Tuesday, November 21, 2006
A Right Royale Pain in the Balls
It's often said that politicians are out of touch with both reality and the great British Public. A massive disconnect to do with voter apathy, a general distrust of politicians (who are, by the almighty wisdom of opinion polls, "lower than estate agents"), disaffected "yoof" and so on. However, it's hardly surprising, because it seems that the great British Public is well out of touch with anything approaching reality, to judge by the reaction to "Casino Royale" on the BBC News (NEWS, I ask you) web site.
http://newsforums.bbc.co.uk/nol/thread.jspa?threadID=4773&&edition=1&ttl=20061120122938
I feel privileged indeed that my hard earned spondoolicks are not only funding the BBC to give a forum to it's innumerate and scientifically illiterate journalists to spend their time debunking peer reviewed, expertly authored, epidemiological studies about mortality rates in Iraq, but also to give a forum to the equally inept and cinematically illiterate portion of the disengaged British Public that, taken in by the media hyping blitz krieg of propaganda surrounding Casino Royale, have fallen completely for it and believe that, despite the evidence before their very eyes, the steaming pile of festering crap on cinema screens up and down the land, is something approaching a half way decent piece film.
Ok, I'll admit, I'm not a Bond fan. Pretty much I never have been. For example, I used to think Roger Moore was the best Bond, but when I was a kid he was making a lot more of them, and Moonraker did approximate a Sci-Fi film, which is something I've always been a fan of, albeit a tackily cheap one, even for the '80's. More latterly I feel Connery was obviously the best, but that's just because he was a better actor, nothing else. And let's face it, once they got beyond the gadgets with the evident demise of Q, nothing of any interest or surprise ever happens or happened in a James Bond film. Ever. Name one twist, one unexpected plot device, one surprise, one "well I didn't see that coming", or one "that's new" that you've ever gasped when you've seen one. Apart from the gadgets (gondolas turning into speed boats and so on)? You see? Nothing.
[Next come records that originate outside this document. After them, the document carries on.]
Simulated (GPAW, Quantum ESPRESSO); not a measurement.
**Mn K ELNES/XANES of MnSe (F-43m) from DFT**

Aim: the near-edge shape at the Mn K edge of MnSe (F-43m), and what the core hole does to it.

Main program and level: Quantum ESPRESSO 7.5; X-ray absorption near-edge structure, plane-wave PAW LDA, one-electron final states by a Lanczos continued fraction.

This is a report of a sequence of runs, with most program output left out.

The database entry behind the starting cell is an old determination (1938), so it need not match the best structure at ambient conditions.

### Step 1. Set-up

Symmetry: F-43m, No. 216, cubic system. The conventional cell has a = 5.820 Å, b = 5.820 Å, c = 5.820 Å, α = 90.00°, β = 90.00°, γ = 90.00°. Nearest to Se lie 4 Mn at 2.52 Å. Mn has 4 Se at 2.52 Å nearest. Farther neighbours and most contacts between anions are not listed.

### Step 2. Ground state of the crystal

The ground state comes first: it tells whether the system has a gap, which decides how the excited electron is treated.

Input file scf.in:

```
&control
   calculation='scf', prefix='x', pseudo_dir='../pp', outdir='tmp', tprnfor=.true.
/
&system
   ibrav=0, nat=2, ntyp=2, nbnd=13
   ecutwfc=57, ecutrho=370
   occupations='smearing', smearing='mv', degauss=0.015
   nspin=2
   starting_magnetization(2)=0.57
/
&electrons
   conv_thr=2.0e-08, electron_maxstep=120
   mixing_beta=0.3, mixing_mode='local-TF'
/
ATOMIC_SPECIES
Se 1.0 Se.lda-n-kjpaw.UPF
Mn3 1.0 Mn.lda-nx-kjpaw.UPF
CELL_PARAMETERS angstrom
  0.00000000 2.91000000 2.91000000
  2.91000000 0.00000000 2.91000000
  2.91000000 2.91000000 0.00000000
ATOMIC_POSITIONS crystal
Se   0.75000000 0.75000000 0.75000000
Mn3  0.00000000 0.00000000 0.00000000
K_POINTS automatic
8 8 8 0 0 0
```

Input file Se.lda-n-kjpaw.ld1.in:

"Hahaa" you might say, "that's the point - it's a cinematic convention - we expect a teaser introduction, a flirtation with Moneypenny, an assignment from M, a foreign location, lots of gadgets from Q, much mayhem, lot's of explosions, a few fist fights, a few stop overs for shags with lovely ladies, a secret base detonating, and a comedy shag at the end with a receiver being turned off on indignant MI6 officials, while Bond plus A.N Other model get it on upside down in the torpedo tube of a submersible of some description. The enjoyment comes from seeing what kinds of things happen along the way, we enjoy the familiarity and the easy charm of Bond demolishing villains and causing devastation as he goes, and the cool manner of his dispassionate dispatching of his enemies. We enjoy the cool calm sophistication of this ice-cold killer (the champagne, the caviar, foie gras, the martinis, the sharp suits, all the easy expectation of a public school boy for the finer things in life). He's like a sort of good guy Hannibal Lecter - except we are never repelled by his brutality, only charmed as he dispenses his Arnie Schwarzenegger like witticisms over the corpses of his always-asking-for-it victims with all the subtlety of a bullet in the face ('shocking', 'he lost his head', 'stick around' and so forth)".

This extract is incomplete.